And when I open up Activity Monitor, Safari is what eats up the most RAM. You have to do a force quit on Safari every week or so just to refresh the cache or (unless you shut down each day) it will just eat more ram over time. And people complain about Chrome, Safari isn't any better for hogging RAM.
I have clients that have the M1 iMac with 8GB. They do 4K video editing and photoshop. Works fine for them. No memory pressure issues.
 
I have clients that have the M1 iMac with 8GB. They do 4K video editing and photoshop. Works fine for them. No memory pressure issues.

Exactly. So these people who say that 8GB isn't enough to even run the OS are full of crap. I purposely bought the base model because I refuse to be another victim of the Apple tax and I got mine on sale with a decent discount because I know Apple MSRPs are over inflated. if I need to edit a movie production then I have my desktop with 128GB ram. I only render out simple videos on the Air and it's more than capable with 8GB and Im still able to keep my other programs open.

Safari is the biggest memory hog of them all, that's right Apples own browser. It's just as bad as Chrome. Keep your same websites open for 4 or 5 days without shutting the laptop down and each website will consume 1.5+GB of ram EACh.
 
And well over 80% of all Mac users will never utilize it. Well, maybe once. A few may run a benchmark.
Hallmark of bad punditry: statistics pulled out of the derriere and condescending attitude toward others

THEY watch bad movies and don't read. THEY are horrible drivers who text while driving. THEY don't do anything on their computers but email and browsing (as if the modem browser isn't one of the biggest memory hogs around).
 
I just hope they don’t make software even sloppier and more bloated with establishing 16gb as new baseline and leaving people who bought devices recently in the dust
 
No PC company has moved to 32gb standard other than in gaming laptops.

That's an empty claim because most PC company's "standard" laptops are $500 flying bricks. You can probably find them with 4GB if you look... Apple simply doesn't have a dog in that race.

Look at any premium "ultrabook"-type PC with a remotely comparable price-, spec- or brand-wise to - say - a M4 MacBook Pro and 32GB of LPDDR5 is not hard to find (often with 1TB SSD as well) e.g.


...all of those come with 32GB LPDDR5X and by the time you're spending over $1500 they come with 1TB SSD. Where you can't find models with 32GB base, the upgrade is often cheaper - Lenovo wants about $200 for an extra 32GB (Apple still wants $200-per-8GB for upgrades)

It's true that Apple's bump to 16GB base has levelled the playing field a lot and it's nowhere near as ridiculous as it was a week ago - they've just about caught up, but they're hardly ahead of the game and they're still charging a ludicrous rate for upgrades.
 
great. then buy a PC.
Why would I need to buy a PC? Macs come with 16GB by default now. You’re the one complaining about the RAM amount in new Macs, not me.

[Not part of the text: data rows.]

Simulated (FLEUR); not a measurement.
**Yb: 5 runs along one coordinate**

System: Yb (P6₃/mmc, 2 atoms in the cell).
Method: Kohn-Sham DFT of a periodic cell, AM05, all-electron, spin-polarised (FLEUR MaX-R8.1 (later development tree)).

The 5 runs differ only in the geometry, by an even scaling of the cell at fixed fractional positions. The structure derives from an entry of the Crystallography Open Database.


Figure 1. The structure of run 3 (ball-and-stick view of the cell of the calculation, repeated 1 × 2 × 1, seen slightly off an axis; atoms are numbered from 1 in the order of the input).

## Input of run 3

On what level does your reply make any sort of sense? Should I tell you to buy a PC so that you can have a machine with 8GB of ram? Because it makes just as much sense as you saying it to me.
 
Because 8gb is no longer an option for anyone now that Apple Intelligence is part of MacOS. It simply would not work with that little RAM, AI models take up a lot of space.

I hope 16GB still feels like a lot of RAM, because that's what my M4 mini I preordered has. I am going to assume Apple learned from their mistake last time around... because no, you are actually wrong... 8GB was never enough. It was the absolute bare minimum to have a machine that runs at all. That's different from being enough. The thing is, Apple Silicon is so fast you can't tell when it's swapping between the RAM and the SSD... but it's still bad that it has to do it.
4 GB was not enough for Mac OS in 2020, and 8 GB was the next step up. It was not Cook being benevolent.
 
The real issue behind the smoke is people simply want to pay less/get more--a complaint as old as time that will continue on forever.

The real issue was - and still is - the $200-per-8GB upgrade charge which is totally disproportionate to the actual cost of LPDDR5x RAM. As per my earlier post, for example, Lenovo want $200 for a 32GB to 64GB LPDDR5X upgrade on a Thinkpad.

8GB may be fine for some people, but some people do need more (and some people will need more than 16GB) and Apple wants a small fortune for what should be a fairly minor upgrade.

Upgrading the old $600 Mac Mini to a relatively modest 16GB/512GB SSD config cost an extra $400 - more than half the cost of the machine. For an extra 8GB of LPDDR5x and an extra 256GB of flash. Probably about $100 retail in extra parts - and about twice what most other PC makers would charge for the same upgrade.

Now you get 16GB base, so you just need $200 - only 1/3 of the price of the machine - to bring the storage up to something practical for serious use. Whoop.

With Apple it's not so much "I want to pay less and get more" it's "When I pay more I don't want to get fleeced".